93

I like to filter json files using jq:

jq . some.json

Given the json containing an array of objects:

{
  "theList": [
    {
      "id": 1,
      "name": "Horst"
    },
    {
      "id": 2,
      "name": "Fritz"
    },
    {
      "id": 3,
      "name": "Walter"
    },
    {
      "id": 4,
      "name": "Gerhart"
    },
    {
      "id": 5,
      "name": "Harmut"
    }
  ]
}

I want to filter that list to only show the elements with id having the value 2 and 4, so the expected output is:

{
  "id": 2,
  "name": "Fritz"
},
{
  "id": 4,
  "name": "Gerhart"
}

How do I filter the json using jq? I have played around with select and map, yet didn't got any of those to work, e.g.:

$ jq '.theList[] | select(.id == 2) or select(.id == 4)' array.json
true
k0pernikus
  • 60,309
  • 67
  • 216
  • 347

4 Answers4

137

From the docs:

jq '.[] | select(.id == "second")' 

Input [{"id": "first", "val": 1}, {"id": "second", "val": 2}]

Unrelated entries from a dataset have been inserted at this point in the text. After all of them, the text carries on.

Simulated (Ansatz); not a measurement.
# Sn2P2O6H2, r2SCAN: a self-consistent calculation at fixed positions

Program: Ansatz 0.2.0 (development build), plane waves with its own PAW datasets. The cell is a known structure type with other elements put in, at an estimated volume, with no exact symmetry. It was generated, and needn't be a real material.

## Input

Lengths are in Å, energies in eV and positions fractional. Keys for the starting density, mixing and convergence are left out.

Output {"id": "second", "val": 2}

I think you can do something like this:

jq '.theList[] | select(.id == 2 or .id == 4)' array.json
André Senra
  • 1,875
  • 2
  • 11
  • 13
22

You could use select within map.

.theList | map(select(.id == (2, 4)))

Or more compact:

[ .theList[] | select(.id == (2, 4)) ]

Though written that way is a little inefficient since the expression is duplicated for every value being compared. It'll be more efficient and possibly more readable written this way:

[ .theList[] | select(any(2, 4; . == .id)) ]
Jeff Mercado
  • 129,526
  • 32
  • 251
  • 272
  • Clever use of [if behavior when condition returns multiple results](https://github.com/stedolan/jq/blob/master/docs/content/3.manual/manual.yml#L2033-L2035)! – jq170727 Aug 28 '17 at 00:30
8

Using select(.id == (2, 4)) here is generally inefficient (see below).

If your jq has IN/1, then it can be used to achieve a more efficient solution:

.theList[] | select( .id | IN(2,3))

If your jq does not have IN/1, then you can define it as follows:

def IN(s): first(select(s == .)) // false;

Efficiency

One way to see the inefficiency is to use debug. The following expression, for example, results in 10 calls to debug, whereas only 9 checks for equality are actually needed:

.theList[] | select( (.id == (2,3)) | debug )

["DEBUG:",false]
["DEBUG:",false]
["DEBUG:",true]
{
  "id": 2,
  "name": "Fritz"
}
["DEBUG:",false]
["DEBUG:",false]
["DEBUG:",true]
{
  "id": 3,
  "name": "Walter"
}
["DEBUG:",false]
["DEBUG:",false]
["DEBUG:",false]
["DEBUG:",false]

index/1

In principle, using index/1 should be efficient, but as of this writing (October 2017), its implementation, though fast (it is written in C), is inefficient.

peak
  • 105,803
  • 17
  • 152
  • 177
0

Here is a solution using indices:

.theList | [ .[map(.id)|indices(2,4)[]] ]
jq170727
  • 13,159
  • 3
  • 46
  • 56